Like Barry Wright, this source thinks the arrests are political, and that all charges will be dropped.

Students at Malcom X College, per this article, think “‘Deranged whites not brothers’ are guilty of the nine slayings”. The students “share one opinion. ‘Xxxxxxx don’t commit those kind of crimes. Those are hunky crimes.’”

The students deny there’s any De Mau Mau group on campus, as does Malcolm X President Charles G. Hurst.

by Edmund J. Rooney and Phillip J. O’Connor

Police found a handwritten “secret membership list” of 150 names of the De Mau Mau group, an investigator told The Daily News, at one of the suspect’s apartments.

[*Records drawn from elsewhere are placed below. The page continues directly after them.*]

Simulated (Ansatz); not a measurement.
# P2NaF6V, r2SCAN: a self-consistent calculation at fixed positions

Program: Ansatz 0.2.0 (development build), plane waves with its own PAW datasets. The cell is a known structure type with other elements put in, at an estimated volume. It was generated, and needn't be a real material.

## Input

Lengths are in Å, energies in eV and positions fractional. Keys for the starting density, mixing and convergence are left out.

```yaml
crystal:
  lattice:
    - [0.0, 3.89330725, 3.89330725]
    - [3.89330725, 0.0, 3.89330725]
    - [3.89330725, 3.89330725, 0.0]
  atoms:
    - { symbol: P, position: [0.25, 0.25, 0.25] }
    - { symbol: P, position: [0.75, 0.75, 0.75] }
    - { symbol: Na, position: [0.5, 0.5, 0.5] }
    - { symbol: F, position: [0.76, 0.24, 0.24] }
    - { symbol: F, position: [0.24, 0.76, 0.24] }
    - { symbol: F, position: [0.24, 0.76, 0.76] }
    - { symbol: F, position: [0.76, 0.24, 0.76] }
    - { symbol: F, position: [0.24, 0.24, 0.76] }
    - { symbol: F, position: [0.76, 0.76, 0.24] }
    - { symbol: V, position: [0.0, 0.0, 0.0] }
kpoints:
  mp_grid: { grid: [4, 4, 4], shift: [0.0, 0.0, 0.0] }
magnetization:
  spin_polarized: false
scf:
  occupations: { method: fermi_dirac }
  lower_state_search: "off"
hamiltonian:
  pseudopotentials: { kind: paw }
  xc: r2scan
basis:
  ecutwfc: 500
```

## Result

“The list, highly prized by investigators, is the first document police have been able to find” on De Mau Mau, which doesn’t use printed literature and doesn’t have a headquarters.

Today’s De Mau Mau Editorials

Chicago Today

“The arrest of six suspects in a series of murders here is both reassuring and frightening…But the size of the nationwide murder-at-random ring believed behind them—an estimated 3,000 blacks who call themselves De Mau Mau—gives every citizen something grim to think about….

“As Sheriff Richard J. Elrod said, it appeared that the suspects were simply ‘roaming the countryside looking for someone to kill.’….No one is safe from madmen who kill whimsically, their only cause a warped hatred of society….

“If the gangs activities are as widespread as supposed, police across the country have an awesome job ahead….Right now the main object is to get these terrorists into custody, before they kill more of us.”

Chicago Daily News

“The complete picture as outlined by law enforcement officials is chilling. It suggests a well-organized gang of young blacks choosing white victims at random and killing them for no comprehensible reason beyond race hatred. The gang is called De Mau Mau, and while only six alleged members are under arrest, wide membership is reported in Chicago and nationwide. Reports that the organization’s purpose is to ‘kill whitey’ and that the next targets were white policemen have been strongly denied.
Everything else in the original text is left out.